And we sure as hell don’t have the right to tell these hurting, oppressed women here in America to quit complaining because they have it “so good.”

Things can be shit here for women. They were for me.

I’m tired of people trying to silence me by telling me I have it “so good.” As I pop my anti-depressant pills every day and deal with panic attacks and PTSD and other after effects from the abuse I’ve suffered, I don’t feel like I have it “so good.” I don’t feel like the liberated woman the media is telling me that I am.

I don’t feel like feminists in this country have “won.”

There are hurting women overseas. There are hurting women here. They aren’t backward, and we aren’t forward.

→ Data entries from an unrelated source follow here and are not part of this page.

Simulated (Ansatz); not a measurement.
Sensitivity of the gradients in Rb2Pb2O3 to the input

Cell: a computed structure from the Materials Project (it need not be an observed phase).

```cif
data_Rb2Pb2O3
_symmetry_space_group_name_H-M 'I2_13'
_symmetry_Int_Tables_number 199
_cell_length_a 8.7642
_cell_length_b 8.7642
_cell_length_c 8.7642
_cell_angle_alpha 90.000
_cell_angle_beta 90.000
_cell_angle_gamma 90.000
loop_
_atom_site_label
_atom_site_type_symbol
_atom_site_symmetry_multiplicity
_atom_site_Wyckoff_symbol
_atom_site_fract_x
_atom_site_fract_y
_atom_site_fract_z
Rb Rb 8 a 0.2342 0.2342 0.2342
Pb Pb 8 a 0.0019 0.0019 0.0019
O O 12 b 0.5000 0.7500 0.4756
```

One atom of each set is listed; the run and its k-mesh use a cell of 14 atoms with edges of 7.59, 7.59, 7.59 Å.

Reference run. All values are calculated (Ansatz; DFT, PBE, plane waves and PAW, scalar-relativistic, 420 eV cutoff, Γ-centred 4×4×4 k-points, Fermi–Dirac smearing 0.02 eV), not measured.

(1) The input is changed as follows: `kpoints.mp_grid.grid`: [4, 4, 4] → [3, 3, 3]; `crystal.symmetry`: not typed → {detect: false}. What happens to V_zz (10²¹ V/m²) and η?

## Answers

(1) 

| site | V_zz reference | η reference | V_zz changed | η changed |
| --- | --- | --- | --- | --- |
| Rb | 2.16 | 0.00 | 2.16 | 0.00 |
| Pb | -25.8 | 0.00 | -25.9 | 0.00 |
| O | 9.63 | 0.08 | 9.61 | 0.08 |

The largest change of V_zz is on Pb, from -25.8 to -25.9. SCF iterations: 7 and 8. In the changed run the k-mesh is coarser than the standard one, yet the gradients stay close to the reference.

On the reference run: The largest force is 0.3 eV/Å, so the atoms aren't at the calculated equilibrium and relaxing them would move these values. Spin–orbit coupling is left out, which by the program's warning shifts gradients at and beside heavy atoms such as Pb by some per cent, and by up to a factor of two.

We’ve all got a lot of work to do.



We have sisters in Islam

The word of God, the Qur’an, the text of the Qur’an is divine revelation. That is unchangeable. But human beings’ understanding of the word of God–this is not divine. –Zainah Anwar

I’ve found a connection with the Muslim women whose stories are found within the pages of Fawzia Afzal-Khan’s book, Shattering the Stereotypes: Muslim Women Speak Out. 

I find myself wanting to meet these women, give them hugs and say, “You GET it.” Because these women understand…

They understand what it’s like to have their beloved religion hijacked by patriarchal men.

They understand what it’s like to study a holy text over and over, only to be dismissed by people who say, “Well the Qur’an clearly says…”

They understand how frustrating it is to have to explain to other religious people why feminism isn’t evil and to have to explain to other feminists why their religion isn’t evil.

They understand how confusing it is to be demanded that they reconcile the teachings of a just God with men’s teachings of backwards gender roles.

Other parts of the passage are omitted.